Congrats 100lb Club

  • According to this article most Americans don't know if they are gaining or losing weight.

    Even if March wasn't what you'd hoped it would be you're still here. Still tracking your weight or inches. Still trying to find a way to become healthier.

    So if you lost weight in March congratulations, keep it up!!

    If you didn't lose weight congratulations you're still here fighting!

    In either case you're ahead of many people.
  • Interesting article especially the unintentional weight gain with the specific groups!!

    Love your post! Very true! :highfive: Now only if this had a like and share feature like FB, lol.
  • Thank you!
  • that was really helpful to read today. I'm not on plan right now, but I'm not considering myself off track either. I still weighed in today (even though I'm not changing my ticker) and I'm still reading here, even if I'm not as actively posting right now. I know that I have to get back to actively being on plan, but I'm giving myself a break right now until I feel physically better from a bad cold/cough.

    And this is a big difference from before, when I would have just said eff it, if I'm not on-plan, then I am OFF plan, way off. Right now, I've just pressed the pause button and as soon as I feel well enough to do all my shopping and prep and cooking, I will be back 100%.
  • When I first got weighed after declining over and over at my doctor's office, I swear I almost threw up when I saw 328 on the scale (and I don't think this was my highest).

    If the doctor had asked me prior to weighing, I might have said 250 or 260, lowballing due to embarrassment but never ever thinking I was over 300.

    Not sure if I was just used to my weight and my limited mobility (walking, climbing stairs, etc.) or just didn't want to acknowledge how out of control I really was.

    I'm down 122lbs and hopefully a few more tomorrow at my weigh-in but seriously, as much as I feel better and hopefully look better, I'm still ME. And I can't compare my weight to others when I see them as I have no scope to measure what someone weighs whether it's high or low.

    In my head I looked like a Barbie doll but in reality I was an oompa-loompa.
  • Great find Rodeogirl March definitely went in like a lion for me and out like a lamb. Here's hoping April will be better!
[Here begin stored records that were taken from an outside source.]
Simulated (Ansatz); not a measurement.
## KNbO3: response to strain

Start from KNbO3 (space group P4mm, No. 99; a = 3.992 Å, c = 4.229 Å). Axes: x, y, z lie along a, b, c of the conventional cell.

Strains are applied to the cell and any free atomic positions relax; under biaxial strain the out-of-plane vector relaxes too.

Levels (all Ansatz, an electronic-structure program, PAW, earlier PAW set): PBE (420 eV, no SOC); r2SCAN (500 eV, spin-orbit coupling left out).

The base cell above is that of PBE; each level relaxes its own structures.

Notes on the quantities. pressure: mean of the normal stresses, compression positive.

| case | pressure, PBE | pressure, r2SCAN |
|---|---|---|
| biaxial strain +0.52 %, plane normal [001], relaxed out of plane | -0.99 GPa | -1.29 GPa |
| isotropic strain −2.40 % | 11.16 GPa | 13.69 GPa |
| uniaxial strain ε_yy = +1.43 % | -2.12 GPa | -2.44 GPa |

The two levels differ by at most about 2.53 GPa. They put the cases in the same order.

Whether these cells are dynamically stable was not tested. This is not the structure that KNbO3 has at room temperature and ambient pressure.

    Onwards and downwards!
  • April keep posting a little even when you don't quite feel like it - don't drift away!

    Also, this is totally my opinion, but I did the same thing in 2009 - took a break and didn't update my ticker and gained back most of what I'd lost and stayed away for 4 years out of embarrassment. Looking back, for me, not updating my ticker kept me in denial.

    So my thought is update your ticker, and remember we will NOT judge you because most of us have been there. I really believe the truth will set you free and urge you not to be afraid of it.

    Your starting weight is pretty close to my goal weight for my first milestone (250) so remember there are many of us just hoping to someday get to where you already are!
    You've worked hard, I bet, and anything that can slow down a regain you'll be grateful for later. Don't make the same mistake I did.

    If you really don't want to update the ticker, that's ok - you have to do what's best for you. But we're still here all struggling along too, so don't be a stranger!
  • Interesting article, Thanks for posting!
  • Thank you for posting - this was really uplifting for me, as I've been struggling a bit mentally/emotionally for the past few days!
  • This is really uplifting. I didn't read the article yet but I've been struggling these last few weeks. I don't want to back slide. I won't allow myself. If it means maintaining 234 for a while, that's what I will do.